From Iceland — Drones Banned At Vatnajökull National Park

Drones Banned At Vatnajökull National Park

Published August 19, 2016

Andie Sophia Fontaine
Photo by
Kevin Baird/Creative Commons

Rangers of the northern section of Vatnajökull National Park have banned the use of drones in the area, except under special circumstances. This is being done primarily to preserve the integrity of wildlife in the area.

Vísir reports that signs in the area, in both Icelandic and English, warn visitors not the employ drones. Guðmundur Ögmundsson, a ranger for the park, told reporters that the ban is in place in part to protect bird life in the area. It has been shown elsewhere in the world that drones can have a negative impact on falcon nesting, for example, and Guðmundur suspects this applies to falcons in Iceland as well.

“Nature is sometimes the subject of debate, and we need to take care of our resources,” he told reporters. “That is exactly what we’re doing with this. [Drone use] is always increasing, and we’re confronting the situation before it becomes a problem.”

The drone ban is not total, however. Drones that are used for research purposes, for example, will be permitted.

As reported, drones in Iceland have been increasingly used in Iceland to take aerial shots of practically everything from protest demonstrations to hay harvests.

As their popularity grows, however, even drone hobbyists have concerns about how and where they are used. Brandur Bjarnason Karlsson, the chairperson of the Icelandic Drone Association (IDA), told reporters that drone use has bordered on irresponsible.

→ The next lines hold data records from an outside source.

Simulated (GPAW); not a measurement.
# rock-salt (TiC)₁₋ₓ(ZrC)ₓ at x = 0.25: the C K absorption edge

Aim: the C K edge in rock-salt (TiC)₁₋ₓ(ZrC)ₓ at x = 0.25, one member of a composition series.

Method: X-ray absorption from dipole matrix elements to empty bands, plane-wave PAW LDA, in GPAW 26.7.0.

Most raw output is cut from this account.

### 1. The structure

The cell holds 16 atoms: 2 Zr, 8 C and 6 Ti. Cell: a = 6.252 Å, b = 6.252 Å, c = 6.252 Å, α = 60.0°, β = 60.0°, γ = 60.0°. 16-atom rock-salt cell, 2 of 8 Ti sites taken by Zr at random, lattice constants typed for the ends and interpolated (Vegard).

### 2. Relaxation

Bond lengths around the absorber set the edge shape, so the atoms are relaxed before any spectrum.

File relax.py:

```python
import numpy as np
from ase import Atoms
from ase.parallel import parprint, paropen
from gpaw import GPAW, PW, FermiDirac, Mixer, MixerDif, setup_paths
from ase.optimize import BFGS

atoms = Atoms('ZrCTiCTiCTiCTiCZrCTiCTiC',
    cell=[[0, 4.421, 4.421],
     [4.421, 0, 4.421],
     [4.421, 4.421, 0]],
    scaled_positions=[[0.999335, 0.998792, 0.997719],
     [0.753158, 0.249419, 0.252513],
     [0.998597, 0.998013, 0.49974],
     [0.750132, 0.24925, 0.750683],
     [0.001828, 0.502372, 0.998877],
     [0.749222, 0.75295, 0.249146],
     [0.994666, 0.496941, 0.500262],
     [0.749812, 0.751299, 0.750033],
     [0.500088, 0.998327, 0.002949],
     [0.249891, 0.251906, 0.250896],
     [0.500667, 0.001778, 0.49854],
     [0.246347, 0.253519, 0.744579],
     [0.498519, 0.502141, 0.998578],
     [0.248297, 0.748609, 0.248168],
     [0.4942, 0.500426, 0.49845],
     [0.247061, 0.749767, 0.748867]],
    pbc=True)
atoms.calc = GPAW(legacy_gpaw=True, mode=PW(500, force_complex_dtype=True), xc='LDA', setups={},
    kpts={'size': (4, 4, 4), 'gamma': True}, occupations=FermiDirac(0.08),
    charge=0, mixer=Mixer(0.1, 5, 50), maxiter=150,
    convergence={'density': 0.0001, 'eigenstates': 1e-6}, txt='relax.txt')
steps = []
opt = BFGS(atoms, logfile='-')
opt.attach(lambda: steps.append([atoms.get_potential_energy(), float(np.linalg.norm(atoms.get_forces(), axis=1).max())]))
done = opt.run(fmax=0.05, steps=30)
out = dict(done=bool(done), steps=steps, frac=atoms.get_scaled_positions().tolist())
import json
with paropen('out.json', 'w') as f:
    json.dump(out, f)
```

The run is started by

“People [in the the IDA] don’t like seeing drones being flown over so many people,” he said. “There isn’t a lot of experience yet with ensuring the safe use of these devices.”

Currently, there is a draft for regulations on drone use at the Ministry of the Interior. While the draft still has to go through numerous changes before finalisation, Brandur considers it likely that limits set on flying drones over crowds and densely populated areas will stay.

Drones can be easily bought in Iceland, from shops such as the hardware and home appliances store Elko, for anywhere from 5,000 ISK up to 330,000 ISK. Brandur says the purpose of IDA is to increase awareness of drone use safety, precisely because anyone can buy them.